- Currently GET-UP can call a strike with only a 66% “yes” vote
- Many smaller schools such as BGS and SEAS could be forced to be part of the strike that would be harmful to their education
- Research students are not allowed to make progress on their research during a strike
- Strikes can and do happen
- Labor laws allow union to fine members that cross a picket line to work
Strikes are what gives unions power, without which they have no leverage over their employer. In essence, a union uses the ability to disrupt the employer’s business in order gain an equal standing in negotiations.
However, a strike is only effective if it harms the employer more than the employee. During a strike, we would not get paid (as we would not be making progress toward our degrees), and GET-UP has not confirmed that it would provide a strike fund in order to compensate affected students.
What is even more concerning is that only 66% of members need to vote “yes” to authorize a strike. Typically unions require 80% to call a strike, but GET-UP set the limit much lower. What the extremely low threshold means is that many schools could vote overwhelmingly “no”, and still be forced on strike. For example, schools like BGS and SEAS that represent 25% and 15% of the PhD population, could vote 85% against the strike and still lose.
Research students should be particularly concerned about strikes. While GET-UP’s constitution allows researchers to cross a picket line (see Appendix C), they can only do so in order to prevent the loss of work, not to make progress on their degrees. Researchers could not start new experiments or continue regular work.
For those of us whose main focus is research, the possibility of a strike is terrifying. Being prevented from continuing research, particularly for those in the sciences and engineering departments, would have an incredibly negative impact on us, not the school. Research and progression to getting a PhD go hand in hand, and any delay caused by an outside force is simply not warranted.
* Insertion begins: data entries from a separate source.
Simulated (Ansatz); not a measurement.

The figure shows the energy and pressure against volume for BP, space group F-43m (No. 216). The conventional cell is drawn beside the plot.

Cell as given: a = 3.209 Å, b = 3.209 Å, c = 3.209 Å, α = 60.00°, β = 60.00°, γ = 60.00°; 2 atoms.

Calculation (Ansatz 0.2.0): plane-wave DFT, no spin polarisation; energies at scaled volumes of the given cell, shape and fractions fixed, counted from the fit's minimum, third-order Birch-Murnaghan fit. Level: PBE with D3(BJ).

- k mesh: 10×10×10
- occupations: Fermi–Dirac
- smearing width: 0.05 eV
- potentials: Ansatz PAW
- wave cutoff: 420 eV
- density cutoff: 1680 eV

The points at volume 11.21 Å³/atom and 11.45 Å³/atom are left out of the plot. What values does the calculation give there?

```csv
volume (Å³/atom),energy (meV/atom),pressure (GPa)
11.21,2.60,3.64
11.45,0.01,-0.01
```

GET-UP likes to claim that strikes are rare, but for example graduate students at the University of Oregon went on strike for 8 days. Unions are also legally allowed to fine members who cross the picket line to work. While we could renounce our union membership before a potential strike, we are still required to pay union dues, and we would lose the ability to vote in any union matters (such as contracts and strikes).
For graduate researchers, imagine not being able to do research for a week (or more). Not only will our on degrees suffer, but collaborations, funding, and science itself will be impacted. We at No Penn Union are not overstating the fact that a graduate student union strike honestly frightens us.